How much do you spend on an antique quilt?

Oh! Such a good question!! With no real answer…

Quilts sell for a few dollars to many thousands of dollars. Remember! Many times, what the quilt cost has little to do with the true value. I spent $35 on my first antique (really just vintage) quilt in about 1991. That was a common price for an average “old” quilt.

About the same time that I was spending $35 for my quilt, another quilt was selling at Sotheby’s for $264,000. The Reconciliation Quilt is now housed at the International Quilt Museum. Check it out. That was 1991 dollars - that would be over $579,000 in 2023 dollars. Wowza! Go buy some fabric to make yourself calm down. That cost is nothing compared, right?
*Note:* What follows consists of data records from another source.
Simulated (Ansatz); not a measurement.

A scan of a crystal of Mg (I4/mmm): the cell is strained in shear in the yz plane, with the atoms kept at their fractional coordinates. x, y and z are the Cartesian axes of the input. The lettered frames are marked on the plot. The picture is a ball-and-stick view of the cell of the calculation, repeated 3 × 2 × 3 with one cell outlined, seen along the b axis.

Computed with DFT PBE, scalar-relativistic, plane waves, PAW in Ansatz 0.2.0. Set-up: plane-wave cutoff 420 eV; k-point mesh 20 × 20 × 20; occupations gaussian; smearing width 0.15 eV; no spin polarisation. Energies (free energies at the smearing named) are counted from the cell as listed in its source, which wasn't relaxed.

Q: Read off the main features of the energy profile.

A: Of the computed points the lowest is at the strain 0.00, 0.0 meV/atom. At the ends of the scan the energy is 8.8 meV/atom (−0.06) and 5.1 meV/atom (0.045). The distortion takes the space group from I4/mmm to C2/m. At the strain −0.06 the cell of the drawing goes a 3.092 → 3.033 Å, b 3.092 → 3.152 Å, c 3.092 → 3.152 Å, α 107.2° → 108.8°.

I have purchased a really unique antique quilt for $10. This Tile Quilt is a regional style found in the Northeast, mostly New England. It is all hand appliquéd. Is it worth more than $10? Probably not. It is very worn and fragile with fading and deteriorating fabrics. I love it because it is an example of a certain style that isn’t seen very often, well not often here in Texas anyway.

Ah! What is the most I have ever spent on a quilt, you ask? Ha!! Like I would reveal that!!! I can say that I have spent enough to take my breath away on a few quilts but I have never regretted the purchases. Here are a couple of my most valuable quilts. Did I spend more than what they are worth? Nope. (I am a quilt appraiser after all - hee hee hee!)

This is an 1856 quilt from Connecticut made by Margaret Guild Benedict for her (step) daughter Emily Benedict Nears. This is worthy of much more time that I will give it here. Look for more in the future.

This is an 1844 quilt from near Baltimore, Maryland by Sarah A. White. There are a few other names and initials on the quilt. Like the quilt above, this deserves much more time. Check back....

What if you want to buy an antique quilt? Warning: sometimes one isn’t enough … then you end up like me!

Considerations before making that purchase:

1. What do you plan to do with the quilt?

Decorative? Where do you envision this quilt living – do you want to hang this on a wall? Are you placing it on a bed? Folding it across the back of a rocking chair?

Functional? Do you plan to cuddle with this quilt? Give it as a gift?

2. How will you need to care for this quilt?

Remember to keep it out of the sun / bright light. If you hang it, it will need to come down to rest about every 3 months – gravity is tough on old thread.

The older the quilt, the less handling it will be able to survive. It may be super soft but I can’t recommend using an antique quilt for anything functional.

Where are you going to store this quilt when it needs to rest? Find out more about storage tips here.

3. What is the right price for this quilt?

This is really hard to answer! Before you jump in and make a purchase, spend some time looking at quilts and their prices. Poke around an antique mall, check online sources from Instagram and Facebook to Etsy, eBay and various websites – just search for “antique quilts for sale” and you can find vendors who have websites.

Oh my goodness!! Some of these prices are outrageous!! Well, remember that if it is “For Sale” and still available, the price may be too high!

Think about your disposable income and what you feel comfortable spending. Would you spend $100 for a decorative item? Or only $50? Maybe You would spend $500 or more? Set your budget and look for a quilt in YOUR price range. The more you look, the more you will learn.

4. What do I need to look for in an antique quilt?

  • Condition, condition, condition! (Intact fabrics and stitches, fabric deterioration, fading?)

  • Color

  • Design

  • Your heart (Do you love it?)

I have loved quilts that were not in great condition, they just need more TLC. I rescued this quilt from a dusty corner of an antique store. It has been used as a paint drop cloth at some point and is missing some fabric but if folded just right and placed in a basket, it looked marvelous.

I have loved quilts that are faded. This tan used to be green, but I never saw it that way. I bought it as tan and red and I love it just this way.

I didn’t answer the question. You answer the question. With your realistic budget and your heart. But do think about giving a home to an old quilt. It connects you to your quilting heritage, your quilting sisters (and brothers) in the past and gives new life to a quilt made long ago!